Richard Cohen, the Washington Post columnist, declared on Thursday that President Bush "wanted war" in Iraq, and the White House case for it was mainly false. Yet, three years ago, Cohen wrote that "only a fool" could doubt the president and the need for war.
By Greg Mitchell
(March 30, 2006) -- Richard Cohen, the longtime Washington Post columnist sometimes accused of being a “liberal,” produced a strong column today, titled “Bush Wanted War.” In it he said he had long been skeptical of this idea, but now had come to accept it. That’s all well and good, but where was Cohen a little more than three years ago, when this fact was as plain as the smirk on the president’s face, and the columnist agitated for war anyway?
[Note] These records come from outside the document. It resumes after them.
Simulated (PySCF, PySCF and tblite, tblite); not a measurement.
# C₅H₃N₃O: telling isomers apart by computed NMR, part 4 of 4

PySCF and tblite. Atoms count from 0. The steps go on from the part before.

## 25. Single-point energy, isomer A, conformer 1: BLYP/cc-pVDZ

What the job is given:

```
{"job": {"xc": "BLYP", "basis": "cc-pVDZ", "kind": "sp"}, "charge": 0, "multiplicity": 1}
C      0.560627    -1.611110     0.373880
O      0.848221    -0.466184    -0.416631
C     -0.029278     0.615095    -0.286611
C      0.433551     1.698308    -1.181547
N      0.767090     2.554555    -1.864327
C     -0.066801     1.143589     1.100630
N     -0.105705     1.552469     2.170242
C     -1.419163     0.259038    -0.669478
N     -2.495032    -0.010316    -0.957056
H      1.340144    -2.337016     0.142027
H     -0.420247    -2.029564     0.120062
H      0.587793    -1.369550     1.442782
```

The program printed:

If there was an “I’m sorry for being so stupid” embedded in Cohen’s column I didn’t spot it.
This is the man who, on Feb. 6, 2003, after Secretary of State Colin Powell’s deeply-flawed testimony in New York, wrote: “The evidence he presented to the United Nations -- some of it circumstantial, some of it absolutely bone-chilling in its detail -- had to prove to anyone that Iraq not only hasn't accounted for its weapons of mass destruction but without a doubt still retains them. Only a fool -- or possibly a Frenchman -- could conclude otherwise.”
Yet Cohen has the nerve to write today: “Colin Powell, you may recall, soiled his stellar reputation with a United Nations speech that is now just plain sad to read. Almost none of it is true.”
What about Cohen’s reputation?
Now Cohen observes that “Paul Wolfowitz was obsessed with Iraq, and that seems to have been true of the White House as well.” Of course, this was well-known in 2003, if you looked for it, but it didn’t stop Cohen from cheerleading for the war.
Today Cohen notes there is “plenty of evidence had Saddam on his mind and in his sights from the very moment he got the news of the terrorist attacks on the World Trade Center and the Pentagon.” He concludes: “Whatever Bush's specific reason or reasons, the one thing that's so far missing from the record is proof of him looking for a genuine way out of war instead of looking for a way to get it started. Bush wanted war. He just didn't want the war he got.”
Sadly, the same can be said of Cohen.